A pagination bug that dropped one record per page, traced to an inclusive-versus-exclusive range mismatch that passed code review because the test data was too small to expose it.

A terminal showing a paginated query result

The bug report was a single line: "the export is missing rows". Not all of them, which would have been easy. Just some. A customer with a few thousand records had run an export, counted the output, and found it short by a couple of dozen. The number changed depending on how many records they had, which is the kind of detail that should have told me immediately what was going on, and didn't.

The export paginated. It pulled records in batches of fifty, processed each batch, asked for the next, and stopped when a batch came back empty. Standard stuff, written months earlier, reviewed by three people including me, running happily in production ever since. The pagination used an offset and a limit, and computed the offset for each page from the page number.

def page_bounds(page, size=50):
    start = page * size
    end = start + size
    return start, end  # passed to a slice: records[start:end]

Stare at that for a second. It is correct. records[0:50], then records[50:100], and so on, clean exclusive upper bounds, no overlap, no gaps. The slice version was fine. The problem was that this code didn't slice a list. It built a SQL WHERE clause, and somewhere along the way someone had translated the exclusive end into an inclusive BETWEEN.

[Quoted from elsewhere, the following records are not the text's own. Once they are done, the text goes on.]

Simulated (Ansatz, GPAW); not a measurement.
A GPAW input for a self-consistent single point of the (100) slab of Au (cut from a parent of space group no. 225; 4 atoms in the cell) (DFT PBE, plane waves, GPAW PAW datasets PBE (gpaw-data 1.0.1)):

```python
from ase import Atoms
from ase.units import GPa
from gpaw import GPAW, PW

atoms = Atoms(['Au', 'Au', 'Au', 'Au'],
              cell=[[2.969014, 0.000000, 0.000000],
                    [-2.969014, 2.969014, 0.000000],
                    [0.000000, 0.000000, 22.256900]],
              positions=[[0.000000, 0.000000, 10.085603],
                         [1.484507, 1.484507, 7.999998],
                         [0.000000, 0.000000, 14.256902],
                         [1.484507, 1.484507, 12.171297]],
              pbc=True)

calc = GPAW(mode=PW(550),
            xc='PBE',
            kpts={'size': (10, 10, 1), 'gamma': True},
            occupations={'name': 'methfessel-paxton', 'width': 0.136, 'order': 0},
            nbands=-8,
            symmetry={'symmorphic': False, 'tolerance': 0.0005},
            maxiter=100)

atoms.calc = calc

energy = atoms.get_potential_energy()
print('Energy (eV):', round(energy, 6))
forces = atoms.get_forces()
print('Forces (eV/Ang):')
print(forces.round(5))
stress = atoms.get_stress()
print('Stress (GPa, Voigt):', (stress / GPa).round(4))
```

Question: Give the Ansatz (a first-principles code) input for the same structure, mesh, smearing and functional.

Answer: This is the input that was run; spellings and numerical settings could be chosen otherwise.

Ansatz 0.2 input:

-- what the slice-shaped code intended:  start <= id < end
-- what the query actually did:          BETWEEN start AND end-? 
WHERE id BETWEEN :start AND :end

BETWEEN in SQL is inclusive on both ends. So page zero asked for ids 0 to 50, and page one asked for ids 50 to 100. Id 50 was fetched twice, once on each page. The dedup step downstream then quietly threw one copy away. One record per page boundary, swallowed without complaint. With a hundred records you lose one or two and nobody notices in testing. With three thousand records you lose sixty, and a customer counts them.

It survived review for the most ordinary reason there is: the test fixture had thirty rows. Thirty rows is less than one page. The pagination code never ran its second iteration in any test, so the boundary that contained the bug was never exercised. Three of us read the code, agreed the arithmetic looked right, and none of us noticed that "looks right for a list slice" and "is right for an inclusive SQL range" are different claims. The review checked the shape of the code, not the semantics of the boundary, because the only place the boundary mattered was a value of end that the tests never reached.

The fix was one word, BETWEEN start AND end became id >= start AND id < end, and the export came out whole. But the fix I actually cared about was the test. The fixture now has enough rows to force at least three pages, and there's an explicit assertion that every source record appears in the output exactly once. Off-by-ones don't hide from a test that crosses the boundary. They only hide from tests too small to reach it, which, going by the size of most fixtures I've written, is most of them.